Post  HunterICX on Mon Mar 28, 2011 3:52 am

Found a couple of documentaries the other day around that you might find interesting study



The Muromachi period was a division of Japanese history running from approximately 1336 to 1573. The period marks the governance of the Muromachi or Ashikaga shogunate, which was officially established in 1336 by the first Muromachi shogun, Ashikaga Takauji. The period ended in 1573 when the 15th and last shogun, Ashikaga Yoshiaki, was driven out of the capital in Kyoto by Oda Nobunaga.

The early years from 1336 to 1392 of the Muromachi period are known as the Nanboku-chō or Northern and Southern Court period. The years from 1467 to the end of the Muromachi period are also known as the Sengoku period or Warring States period.



The Azuchi-Momoyama period came at the end of the Warring States Period in Japan, when the political unification that preceded the establishment of the Tokugawa shogunate took place. It spans the years from approximately 1568 to 1603, during which time Oda Nobunaga and his successor, Toyotomi Hideyoshi, imposed order upon the chaos that had pervaded since the collapse of the Ashikaga Shogunate. The name of this period is taken from Nobunaga's castle, Azuchi Castle, in the present-day town of Azuchi, Shiga Prefecture and Hideyoshi's castle, Momoyama Castle (also known as Fushimi Castle), in Kyoto.

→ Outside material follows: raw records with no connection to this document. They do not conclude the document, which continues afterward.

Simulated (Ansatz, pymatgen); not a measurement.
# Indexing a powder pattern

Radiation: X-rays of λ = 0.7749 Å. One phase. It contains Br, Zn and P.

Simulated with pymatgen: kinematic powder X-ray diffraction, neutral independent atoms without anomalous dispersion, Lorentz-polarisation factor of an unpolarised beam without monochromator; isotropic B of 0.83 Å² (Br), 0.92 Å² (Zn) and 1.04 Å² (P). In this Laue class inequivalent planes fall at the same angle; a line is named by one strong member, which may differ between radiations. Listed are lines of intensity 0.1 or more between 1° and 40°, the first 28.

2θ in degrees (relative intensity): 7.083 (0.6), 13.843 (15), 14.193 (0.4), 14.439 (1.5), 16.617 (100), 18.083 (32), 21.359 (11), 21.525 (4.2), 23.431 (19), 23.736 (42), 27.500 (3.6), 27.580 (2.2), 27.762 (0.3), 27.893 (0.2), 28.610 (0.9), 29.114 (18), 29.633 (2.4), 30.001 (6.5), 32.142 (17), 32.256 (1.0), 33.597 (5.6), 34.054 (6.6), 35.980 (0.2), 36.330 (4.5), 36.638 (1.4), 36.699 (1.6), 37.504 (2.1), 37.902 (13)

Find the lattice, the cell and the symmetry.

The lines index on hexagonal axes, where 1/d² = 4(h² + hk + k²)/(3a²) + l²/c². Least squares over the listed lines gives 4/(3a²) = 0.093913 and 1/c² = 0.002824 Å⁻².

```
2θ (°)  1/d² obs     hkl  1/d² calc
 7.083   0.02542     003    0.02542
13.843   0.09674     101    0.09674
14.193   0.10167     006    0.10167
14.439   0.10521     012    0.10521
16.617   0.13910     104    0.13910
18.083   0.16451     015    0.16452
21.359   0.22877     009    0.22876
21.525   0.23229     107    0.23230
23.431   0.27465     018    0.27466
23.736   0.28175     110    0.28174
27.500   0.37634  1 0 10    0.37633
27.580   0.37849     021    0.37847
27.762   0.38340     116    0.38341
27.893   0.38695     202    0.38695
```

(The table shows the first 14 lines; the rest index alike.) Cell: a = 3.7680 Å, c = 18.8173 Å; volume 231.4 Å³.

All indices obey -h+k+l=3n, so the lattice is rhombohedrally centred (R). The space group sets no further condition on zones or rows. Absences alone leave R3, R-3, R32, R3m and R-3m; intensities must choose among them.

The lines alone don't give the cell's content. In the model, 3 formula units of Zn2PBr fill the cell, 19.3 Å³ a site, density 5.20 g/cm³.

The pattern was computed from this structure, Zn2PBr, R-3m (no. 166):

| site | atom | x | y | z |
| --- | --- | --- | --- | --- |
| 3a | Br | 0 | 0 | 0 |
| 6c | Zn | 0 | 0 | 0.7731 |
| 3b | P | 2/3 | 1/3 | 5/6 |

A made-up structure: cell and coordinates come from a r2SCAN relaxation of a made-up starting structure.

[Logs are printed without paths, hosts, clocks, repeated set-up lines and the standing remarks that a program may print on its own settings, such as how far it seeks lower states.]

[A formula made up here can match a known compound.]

In broad terms, this period begins with Nobunaga's entry into Kyoto in 1568, when he led his army to the imperial capital in order to install Ashikaga Yoshiaki as the 15th, and ultimately final, shogun of the Ashikaga shogunate, and lasts until the coming to power of Tokugawa Ieyasu after his victory over supporters of the Toyotomi clan at the Battle of Sekigahara in 1600.



The Edo period or Tokugawa period, is a division of Japanese history running from 1603 to 1868 and is the premodern era. The period marks the governance of the Edo or Tokugawa shogunate, which was officially established in 1603 by the first Edo shogun Tokugawa Ieyasu. The period ended with the Meiji Restoration, the restoration of imperial rule by the 15th and last shogun Tokugawa Yoshinobu. The Edo period is also known as the beginning of the early modern period of Japan.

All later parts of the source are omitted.